The clock strikes 10 p.m. and the girl in the room next door is still practicing Wieniawski. The cabin walls are so thin that I can hear every note. This is her last of seven intense hours today of violin practice.
This summer, I took a hiatus from life on the eternal hamster wheel. Far away from my pursuit of a well-rounded skill set at City High, and my desire to be good–or at least proficient–at seven subjects, I was reminded that in each domain exists a depthless challenge, the possibility for profound growth and knowledge and skill, beyond test scores and grades and what is assigned in a class with a structure that will always be finite.
Starting in late June, I spent seven weeks at Meadowmount School of Music, an intensive camp for string players in the Adirondack Mountains of Upstate New York. Located near a town so small that the coffee shop only opens for four hours per week, this summer camp is unique in its focus on solo string repertoire and development. Students are required to practice individually for five hours every day.
Meadowmount’s campus is comprised of primitive cabins scattered around a winding dirt road in the middle of the woods. I could not walk down this road at any time of the day without hearing music emanate from the cabins. The camp is proud to state that it has not seen fundamental structural changes since its founding in 1944. I had no air conditioning in my cabin and my showers turned off after approximately five minutes. Following camp policies designed to promote an environment of total focus and concentration, I did not use electronic devices for most of the day.

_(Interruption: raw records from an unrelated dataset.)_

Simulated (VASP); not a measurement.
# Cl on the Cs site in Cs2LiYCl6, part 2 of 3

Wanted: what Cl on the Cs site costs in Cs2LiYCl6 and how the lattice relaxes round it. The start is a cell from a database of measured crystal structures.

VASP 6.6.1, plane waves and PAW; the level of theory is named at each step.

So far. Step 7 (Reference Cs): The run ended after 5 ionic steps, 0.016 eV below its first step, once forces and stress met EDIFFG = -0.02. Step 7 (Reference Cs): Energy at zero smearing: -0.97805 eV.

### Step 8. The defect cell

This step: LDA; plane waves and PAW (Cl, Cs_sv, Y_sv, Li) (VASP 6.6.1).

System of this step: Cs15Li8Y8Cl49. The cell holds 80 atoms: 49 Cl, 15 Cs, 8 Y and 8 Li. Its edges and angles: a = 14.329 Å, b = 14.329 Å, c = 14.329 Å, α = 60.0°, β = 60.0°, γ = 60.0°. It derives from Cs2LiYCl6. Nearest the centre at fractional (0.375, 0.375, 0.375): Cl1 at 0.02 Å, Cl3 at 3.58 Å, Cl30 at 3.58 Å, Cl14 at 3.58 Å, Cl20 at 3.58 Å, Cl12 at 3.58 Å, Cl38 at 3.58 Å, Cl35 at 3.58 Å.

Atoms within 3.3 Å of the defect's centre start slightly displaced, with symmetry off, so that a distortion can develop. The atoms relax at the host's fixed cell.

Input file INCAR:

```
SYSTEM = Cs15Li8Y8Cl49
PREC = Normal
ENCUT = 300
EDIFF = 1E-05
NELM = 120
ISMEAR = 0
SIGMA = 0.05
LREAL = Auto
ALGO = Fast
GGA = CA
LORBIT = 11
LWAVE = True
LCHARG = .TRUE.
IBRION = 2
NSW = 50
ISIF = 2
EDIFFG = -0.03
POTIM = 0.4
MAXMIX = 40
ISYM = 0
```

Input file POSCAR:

This stringent “summer break” gave me the opportunity to engage in an activity in a way that is impossible to do during the school year. Violin is a skill that requires tens of thousands of hours of dedicated practice in order for the musician to reach a high level. In my seven weeks at Meadowmount, I worked, breathed, and dreamed violin–and as a result, I improved profoundly.
In the classroom, the best possible grade is 100%. This means that in school, the possibility for growth and improvement is finite, and so is the mindset with regards to growth. A student who earns 95% in a class only has 5% more that they could improve, even if the topic taught in the class has infinite possibilities. School academics only manage to scratch the surface of what could be learned in a field.
By contrast, in the world of violin, no one–and I mean no one–ever reaches 100%. Even professional soloists, of which there are very few, work day after day to improve their technique, their artistry, and their ability to listen to themselves and change what they want to improve. The nature of classroom learning limits students to thinking only about what they must do to earn good grades, instead of considering what they could do to be the best they could possibly be in a domain. Why should I be satisfied with earning “good grades,” when I could choose my own individual challenges?
The point of putting sincere, consistent effort into a skill, year after year, is not to achieve a final goal, but to engage in an eternal pursuit. I will never be as good a violinist as I want to be, and that is the point. To quote one of my most inspiring teachers, “I will die long before I reach my goal.”